In a recent working session with a client's tax team, someone summed up the old way of handling notices in three words: hunting and pecking. Keying data in by hand, field by field, notice by notice. The verdict on the call was blunt and familiar: it "wasn't very effective." And the reason it wasn't was equally familiar: the volume. As one of our team put it, that approach never works, "especially with your kind of data — you guys get a lot of volume."
That short exchange captures a truth most high-volume tax operations live every day, so it's worth pulling apart. Because the lesson isn't just "automation good, manual bad." It's about what high volume actually does to a manual process, and what it really takes to fix it.
A manual, hunt-and-peck process can look perfectly fine at low volume. A handful of notices a month is annoying but survivable; someone keys them in, tracks them on a spreadsheet, and moves on. The trouble is that this approach doesn't degrade gracefully. Double the volume and you don't get twice the effort; you get twice the effort plus the rework from more transposed figures, more missed fields, more items that slip past a deadline because there simply weren't enough hours to get to them.
At real volume, hunting and pecking stops being a productivity problem and becomes a risk problem. Every manual keystroke is a chance to mis-key an amount, an entity, or a due date — and in notice handling, a missed due date isn't a typo you fix later. It's a penalty, an escalation, an avoidable scramble. The manual process doesn't just slow a busy team down. It quietly converts volume into exposure.
The other thing that comes through in any conversation with a working tax team is how little slack there is. Days run back-to-back-to-back. People cover for each other through vacations and crunch periods. The notion that someone will find a calm afternoon to carefully re-key a backlog of notices is, in practice, fiction.
This is why "just hire another person" or "just be more careful" never solves the volume problem. The constraint isn't effort or diligence — these teams have both in abundance. The constraint is that human attention is finite and expensive, and pointing it at data entry is a waste of the exact expertise you hired them for. The work that deserves a seasoned tax professional's judgment is the ambiguous notice, the contested position, the strategic call — not transcribing the routine ones one character at a time.
The fix is to take the hunting and pecking off their plate entirely: capture each notice on intake, extract the key fields automatically, and let the system do the transcription so people can do the thinking.
Here's what stood out most about that client session, though — and it had nothing to do with software features. It was the cadence. A follow-up summary going out afterward. Action items tracked between meetings. A standing check-in the following week. The relationship wasn't "here's your login, good luck." It was an ongoing partnership with people who stay engaged after go-live.

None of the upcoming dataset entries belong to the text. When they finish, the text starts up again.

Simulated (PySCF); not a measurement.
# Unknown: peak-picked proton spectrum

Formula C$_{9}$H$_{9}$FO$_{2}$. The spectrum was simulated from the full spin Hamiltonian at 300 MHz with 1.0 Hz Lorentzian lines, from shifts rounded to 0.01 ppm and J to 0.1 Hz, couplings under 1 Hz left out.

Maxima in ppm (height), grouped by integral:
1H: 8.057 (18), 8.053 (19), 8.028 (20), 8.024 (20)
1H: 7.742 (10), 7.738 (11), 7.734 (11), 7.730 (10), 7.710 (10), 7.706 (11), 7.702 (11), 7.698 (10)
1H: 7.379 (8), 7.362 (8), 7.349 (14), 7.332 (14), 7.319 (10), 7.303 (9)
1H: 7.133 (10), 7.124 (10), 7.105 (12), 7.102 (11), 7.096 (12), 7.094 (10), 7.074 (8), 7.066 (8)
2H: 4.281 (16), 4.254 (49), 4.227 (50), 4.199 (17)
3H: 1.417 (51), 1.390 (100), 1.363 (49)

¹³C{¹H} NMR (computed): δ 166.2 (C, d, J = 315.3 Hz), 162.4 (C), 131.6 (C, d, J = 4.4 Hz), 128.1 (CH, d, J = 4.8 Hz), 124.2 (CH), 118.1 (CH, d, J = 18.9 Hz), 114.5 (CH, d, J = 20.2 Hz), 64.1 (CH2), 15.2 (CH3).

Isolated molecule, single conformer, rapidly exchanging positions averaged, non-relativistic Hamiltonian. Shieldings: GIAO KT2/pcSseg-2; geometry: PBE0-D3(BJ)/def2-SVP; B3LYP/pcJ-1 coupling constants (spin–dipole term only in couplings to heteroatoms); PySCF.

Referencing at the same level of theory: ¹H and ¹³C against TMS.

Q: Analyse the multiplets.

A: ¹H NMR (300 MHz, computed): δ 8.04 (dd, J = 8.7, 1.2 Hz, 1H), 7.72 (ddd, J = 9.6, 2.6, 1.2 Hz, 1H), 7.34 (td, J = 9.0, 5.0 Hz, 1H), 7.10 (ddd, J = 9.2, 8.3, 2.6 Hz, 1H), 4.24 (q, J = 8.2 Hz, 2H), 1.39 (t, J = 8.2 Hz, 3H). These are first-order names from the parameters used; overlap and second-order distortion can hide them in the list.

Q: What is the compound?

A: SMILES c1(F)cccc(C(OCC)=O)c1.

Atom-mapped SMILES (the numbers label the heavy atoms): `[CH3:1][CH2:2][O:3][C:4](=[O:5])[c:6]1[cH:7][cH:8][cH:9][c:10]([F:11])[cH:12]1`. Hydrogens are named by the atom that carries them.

That distinction matters more than it gets credit for. Plenty of tools can automate data capture. Far fewer vendors actually sit with a client's real data, see where the volume and the edge cases live, and keep working the problem week over week until the process genuinely runs. High-volume environments are messy in specific ways — odd formats, unusual jurisdictions, exceptions that no demo anticipates — and getting from "installed" to "actually working" takes a partner who shows up, takes notes, and follows through.
The teams that succeed with automation aren't the ones who bought the cleverest software. They're the ones who gained a partner that treated their backlog and their quirks as a shared problem to be solved, not a ticket to be closed.
The throughline from that conversation is simple. Hunting and pecking fails not because the people are doing it wrong, but because manual transcription cannot keep pace with real volume — and trying to make it keep pace just burns out skilled professionals and converts workload into risk.
Replacing it does two things at once. It removes the error-prone, time-devouring keystrokes. And, when paired with a partner who stays engaged, it gives a busy team back the one thing it never has enough of: capacity to apply judgment where judgment actually matters.
That's the real end state. Not a department that types faster — a department that stopped typing, and started deciding.